Sunday, September 28, 2014

Guilt Free Learning Notes

So the notes I've been relying on are kind of a wreck this week, because this last week was full of emergencies about my parents, and the formal learning kind of collapsed. We spent part of one morning listening to poetry set to music and spoken. We started off with Loreena McKennitt's The Stolen Child, and I went looking for a spoken version and found one, which lead to Sailing to Byzatium, which I've never heard read before. And because of Melanie's Shakespeare we went on to Fern Hill and then to Kenneth Branagh's St. Crispin's Day Speech. After that I noodled around on YouTube and found Sir Ian McKellen, very young, in MacBeth, talking to the witches.

The kids weren't much interested in the MacBeth, but later in the week I was reading some children's poetry to Nat and found the witches' speech and connected it, and he remembered the film version.

On Monday afternoon I took the boys to get their hair cut and sort of accidentally picked up a Frog and Toad collection, hardbound, to replace all our crumbling paperbacks. The next day I read several of them aloud and then had to go do something, and heard Nat take up the reading as I left the room.
Post haircut treat
The next day I think was Mesopotamian videos and then playdough cuneiform.
I hate playdough.

But catching Nat reading to Thomas made everything better.

Wednesday we went on a big trip to visit my parents, and then lunch out, and then a beautiful playground for lots and lots of running around. 
Nat bravely turning a handle that operates a little rail car
After we got home it was quiet time, which means videos and drawing and computer games. Elizabeth has been doing these very complicated drawings with hundreds of tiny marks, and I finally got a picture:
She sometimes draws on top of someone else's art, as in this picture, and sometimes does drawings from scratch. I love it. She's very intent and hates to be interrupted.

Wednesday was when things started to degenerate again with my parents, so the rest of the week is kind of a blur. We did some Khan academy, and more reading, and another park visit
Down at the park near the beach, where the boys spent two hours playing tag with some smaller kids, and the girls wandered around chatting happily
And being really really cute


Later on in the week Nat became fascinated with Rube Goldberg machines (which he read about in a magazine. I had no idea what they were) so we looked up videos on Youtube, and interspersed them with creation myths. The kids were very excited by the Egyptian and Hindu myths, and I got down the sandalwood Ganesh and Mim carried it around for a few days. Thomas was royally freaked by the Japanese and Aboriginal myths. I noted, to discuss for later, that in all the myths the humans were created as an afterthought or a side effect of creating everything else. Very interesting.

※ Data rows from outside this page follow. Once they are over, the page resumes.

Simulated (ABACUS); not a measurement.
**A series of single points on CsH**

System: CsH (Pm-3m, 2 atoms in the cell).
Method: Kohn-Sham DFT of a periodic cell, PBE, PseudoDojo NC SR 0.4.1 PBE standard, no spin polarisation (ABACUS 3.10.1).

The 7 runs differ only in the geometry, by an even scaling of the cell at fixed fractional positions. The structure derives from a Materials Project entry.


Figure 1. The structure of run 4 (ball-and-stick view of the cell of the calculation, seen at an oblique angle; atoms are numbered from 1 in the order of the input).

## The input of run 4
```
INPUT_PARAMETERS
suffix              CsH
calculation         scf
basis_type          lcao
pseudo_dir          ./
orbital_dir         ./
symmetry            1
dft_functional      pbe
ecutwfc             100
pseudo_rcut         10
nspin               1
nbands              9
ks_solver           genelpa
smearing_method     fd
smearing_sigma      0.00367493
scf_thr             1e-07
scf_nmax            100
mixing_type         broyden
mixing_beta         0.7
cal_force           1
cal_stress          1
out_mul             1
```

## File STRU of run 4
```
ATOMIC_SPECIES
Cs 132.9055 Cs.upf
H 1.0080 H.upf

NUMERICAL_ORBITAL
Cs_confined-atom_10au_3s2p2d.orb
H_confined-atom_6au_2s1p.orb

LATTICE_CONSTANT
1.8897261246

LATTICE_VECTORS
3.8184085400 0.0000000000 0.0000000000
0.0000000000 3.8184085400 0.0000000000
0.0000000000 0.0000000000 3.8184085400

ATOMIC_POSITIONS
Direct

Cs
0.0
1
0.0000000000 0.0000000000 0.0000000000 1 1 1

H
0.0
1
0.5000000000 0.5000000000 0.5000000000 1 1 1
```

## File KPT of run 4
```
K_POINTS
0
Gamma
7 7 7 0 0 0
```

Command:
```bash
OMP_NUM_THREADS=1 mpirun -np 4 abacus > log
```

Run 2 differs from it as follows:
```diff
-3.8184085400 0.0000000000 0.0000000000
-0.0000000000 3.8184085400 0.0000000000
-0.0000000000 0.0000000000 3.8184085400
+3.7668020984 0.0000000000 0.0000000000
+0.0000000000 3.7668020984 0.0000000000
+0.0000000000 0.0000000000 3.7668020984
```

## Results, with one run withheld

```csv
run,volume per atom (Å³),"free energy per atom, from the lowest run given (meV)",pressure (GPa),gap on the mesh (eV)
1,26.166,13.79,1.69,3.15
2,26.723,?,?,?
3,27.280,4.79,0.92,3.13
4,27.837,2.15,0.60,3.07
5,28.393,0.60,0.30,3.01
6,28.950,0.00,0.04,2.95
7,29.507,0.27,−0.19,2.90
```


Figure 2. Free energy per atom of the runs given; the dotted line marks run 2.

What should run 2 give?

So, looking back, there has been too much screen time but a whole lot of really really good outside time, which is great, because this was probably the last golden week we'll have before it starts to cool off and we all go into hibernation for the winter. The more sun we soak up now, the better. And I managed the Mass readings at breakfast at least some of the time, which is good. I have literally no idea how this coming week will play out, and I am worried about the amount of time and concentration I'll have for the children, but I'm hoping a new book of poetry will arrive in a couple of days, and we'll continue the loose ancient history/poetry/myths things that we've been doing.

3 comments:

Melanie Bettinelli said...

I love Elizabeth's drawing.

My brothers spent much of their childhood fascinated with Rube Goldberg and building contraptions. I seem to recall a computer game along those lines too. I'll have to ask them about it.

lissla lissar said...

The Incredible Machine! I'll see if Geoff can find a copy for Nathaniel.

mrsdarwin said...

Oh, I want to see young Ian McKellen in MacBeth!